Waititi’s burlesque re-imagination of Hitler disguises its criticism through humour. Although at first glance Hitler seems completely absurd, there is a reality within how Waititi characterizes him. The truth is that Waititi plays the idealized version of Hitler, imagined by a 10-year-old boy who’s been brainwashed his entire life by the Nazi regime. Instead of viewing Hitler as the supreme leader, Jojo thinks of him as a mentor and a best friend. This causes Hitler to be portrayed as an exuberant character who only wants Jojo to be the “bestest, most loyal little Nazi” (Jojo Rabbit 00:01:54 ). Waititi’s absurd parody of Hitler deconstructs his authority and resists its oppression with laughter (Baym, Jones 4). Parody strips Hitler of his ideological power with humour, disguising its real intention of political criticism.
3. Exposing and Ridiculing Nazi Germany Through Comparison
The exaggerated humour in parody is blatant, making it easy to recognize; however, the political criticism is often harder to discern. Robert Hariman writes on page 255 of Political Parody in Popular Culture that political criticism happens when the parodied object is “held up to be seen, exposed and ridiculed, rather than discussed, amended and enacted”. The entire film, Jojo Rabbit, does this. It doesn’t sugarcoat; it holds the Nazi regime up to the audience and lets them come to their own decisions. The parodied object (Waititi’s Hitler) is being compared to the original subject (Adolf Hitler), giving the audience two Hitlers to compare and contrast. It is this dichotomy, inherent in parody, that encourages criticism. Waititi’s parody displays two versions of Hitler and the Nazi regime just like the jester presented two versions of the king.
Another intriguing dichotomy that Waititi creates is his re-imagined version of Jungvolk, the Hitler youth camp. Jungvolk was Nazi Germany’s method of brainwashing the youth into believing and adopting their oppressive ideologies. Waititi’s choice of a remote location and costumes resembling those of boy-scouts compares what was Nazi Germany’s indoctrination method to a cheap summer camp. Waititi further emphasizes the boy-scout feel of Jungvolk with the montage sequence of all the youth playing childish camp games like capture the flag. To these youth, Jungvolk is their summer camp. It provides them with a chance to make friends, learn new skills, and most importantly, to belong within a group of people. This comparison suggests that the real power of the Nazi regime was the camaraderie within it. Waititi reinforces this point in the scene between Elsa and Jojo. The scene alternates between closeups of both of their faces as Elsa tells Jojo he’s not a real Nazi. She tells him that he simply “’likes’ Swastikas and ‘likes’ dressing up in a funny uniform and wants to be a part of a club” (Jojo Rabbit 01:04:34). The youthful exuberance of Jungvolk coupled with Elsa’s revealing words in this scene exposes that behind the intimidating masks of the Nazi regime were innocent children who just wanted to belong.

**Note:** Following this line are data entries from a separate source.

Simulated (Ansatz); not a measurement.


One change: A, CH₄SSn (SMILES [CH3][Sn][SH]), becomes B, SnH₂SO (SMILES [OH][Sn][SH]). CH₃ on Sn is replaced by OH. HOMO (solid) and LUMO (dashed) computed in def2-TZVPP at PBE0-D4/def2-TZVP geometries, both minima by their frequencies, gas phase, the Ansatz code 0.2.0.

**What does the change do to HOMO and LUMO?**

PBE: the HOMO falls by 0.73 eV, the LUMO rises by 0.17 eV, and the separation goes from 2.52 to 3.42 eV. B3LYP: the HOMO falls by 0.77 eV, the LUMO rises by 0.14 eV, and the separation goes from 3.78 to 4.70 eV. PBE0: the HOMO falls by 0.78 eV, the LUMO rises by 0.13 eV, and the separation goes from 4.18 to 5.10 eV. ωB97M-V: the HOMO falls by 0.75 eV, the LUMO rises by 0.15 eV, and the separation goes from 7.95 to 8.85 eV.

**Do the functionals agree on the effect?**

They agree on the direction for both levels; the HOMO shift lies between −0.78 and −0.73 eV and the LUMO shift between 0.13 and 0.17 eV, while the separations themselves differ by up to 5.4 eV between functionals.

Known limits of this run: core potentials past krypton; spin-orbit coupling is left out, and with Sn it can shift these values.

While any style of filmmaking can depict Hitler’s Jungvolk, only the dichotomy of parody reveals how Hitler’s success depended on a combination of backstage maneuvering and audience gullibility (Hariman 256). The differences and similarities between the original act and the exaggerated parody expose the subtle techniques Hitler used to control people. Waititi uses parody well to dissect these techniques in order to ensure they will not be repeated.
4. Parody Redistributes Power Surrounding Discourse
Political and social criticism is often borne out of people’s displeasure with the power structures that govern them. Apart from the sheer, murderous horrors of the Holocaust, much of the criticism surrounding Hitler comes down to his control over the people he ruled. In a study exploring the effect of parody in combatting oppressive ideologies, Baym and Jones note that parody is used as an effective method to resist social and political ideologies (Baym, Jones 12). Parody accomplishes this by giving a voice to the stories of those who were oppressed under the doctrine, redistributing agency surrounding the discourse (Hariman 260). This is accomplished in Jojo Rabbit by focusing on stories of the Holocaust that are not represented in mainstream Hollywood film.
Jojo Rabbit’s focus on Elsa and Jojo, a Jewish Holocaust survivor and an indoctrinated German youth, levels the power surrounding the Holocaust by characterizing two stories that have been archetyped over the years. Instead of representing Jews as frail and Nazis as evil like many World War 2 movies do, Waititi makes Elsa a strong hero and Jojo a kind, but brainwashed boy. Waititi gives a voice to stories that are underrepresented with his focus on two different characters who are both controlled by Hitler.
Waititi gives Elsa and Jojo freedom and agency in the last scene of the movie. As Jojo and Elsa celebrate the ending of the war in the streets, Waititi alternates between mid shots and closeup shots of the two dancing joyously. This moment of pure enjoyment stands in stark contrast to the previous scene in which Elsa was still trapped, hiding in the walls. The transition between these two scenes shows how Elsa and Jojo are finally free from the controlling grips of the Nazi regime. Recreating the image of these characters does not strip away the power that Hitler had over them, but it gives them back control over their own representation.
Words have power. It was Hitler himself who wrote in Mein Kempf that, “whoever controls the youth has the future” (Hitler 1999). Those words had power over millions of people. It stripped them of culture, identity and agency. Although nothing can fix the toll the words caused, parody can help level the power that the words still hold. Waititi uses parody in Jojo Rabbit to imitate Hitler and the Nazi regime in a burlesque fashion to undermine their authoritative power. With the audience comparing Waititi’s Nazi Germany to the original regime, Waititi is able to create a different perspective surrounding Nazi Germany that envokes critical thought. Ridiculing and re-writing the Nazi regime allows Waititi to level the power surrounding the topic, giving agency to the people who were controlled most. Although it may seem as if parody underscores the seriousness of a subject, when used well it turns an evil dictator into a clown and the hopelessly oppressed into the heroes.
Baym, Geoffrey, and Jeffrey P. Jones. “News Parody in Global Perspective: Politics, Power, and Resistance.” Popular Communication, vol. 10, no. 1-2, 2012, pp. 2–13., doi:10.1080/15405702.2012.638566.
Hariman, Robert. “Political Parody and Public Culture.” Quarterly Journal of Speech, vol. 94, no. 3, 2008, pp. 247–272., doi:10.1080/00335630802210369.
Hitler, Adolf, 1889-1945. Mein Kampf. Boston :Houghton Mifflin, 1999.
Sherman, Jodi. “Humor, Resistance, and the Abject: Roberto Benigni’s Life is Beautiful and Charlie Chaplin’s the Great Dictator.” Film & History: An Interdisciplinary Journal of Film and Television Studies, vol. 32, no. 2, 2002, pp. 72-81.
Waititi, Taika, director. Jojo Rabbit. Fox Searchlight, 2019.